9. New normals

I love thinking about the human capacity for adaptation. Our ability to adjust to new circumstances and situations is pretty amazing when you think about it. I often think about what new normals I’ve come to accept. There’s that feeling when you move house and you think, “I can’t imagine not getting this bus home every day.” And then you move, and it’s like you have never known any other home. Or what it feels like to go from being single, to being married. I remember how it felt the first time I said, “my husband”. It was weird. Now, it feels totally natural.

When I first found out I was pregnant, for those first 12 weeks, I felt like I was carrying around this secret that was so special and so scary at the same time. It was so strange to feel my body changing. Now, I look like I’m smuggling a cantaloupe and I’ve forgotten what it’s like to not have a big round belly.

When we found out about Junebug’s complications, our world got turned upside down. Everything we had imagined, or assumed or pictured in our minds, was shaken up into a jumble of disbelief and unknowns. And now, nearly a month later, it’s our new normal. We live with it every day, and I’ve forgotten what it was like when my pregnancy felt carefree and straightforward.

But there are lots of positives that come with that new normal. I think about what used to weigh on my mind during the week: work, the untidiness of my house, whether I was getting a little chubby, whether I felt happy and fulfilled with where I was—it’s funny how those things have been shuffled, too.

My new normal isn’t steeped in anger and dissatisfaction with my circumstances. There’s no point talking about whether something is fair—it is what it is. We had a painting when I was little that had a painted quote over raw checkerboarded canvas, for some reason, it popped back into my head out of nowhere the other day:

I do not like the way the cards are shuffled, yet I like the game and want to play. So, through the long, long night, unruffled, I play what I get until the break of day.

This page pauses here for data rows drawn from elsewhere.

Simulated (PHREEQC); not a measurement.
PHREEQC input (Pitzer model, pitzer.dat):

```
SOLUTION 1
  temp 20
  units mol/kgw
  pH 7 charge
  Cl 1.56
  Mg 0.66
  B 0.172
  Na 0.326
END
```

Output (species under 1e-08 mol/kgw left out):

We all have the cards we are dealt, we can’t always choose what they are, but we can choose what we do with them.

My dad once told me, that if everyone in the world threw all their problems into a big pile, and you could pick anyone else’s, you would instantly snatch back your own.

I tell myself that we’re able to handle more than we think we are. It’s in our nature to adapt and survive, until one normal becomes the next new normal. It’s hopefully what will keep my Junebug here with us, too.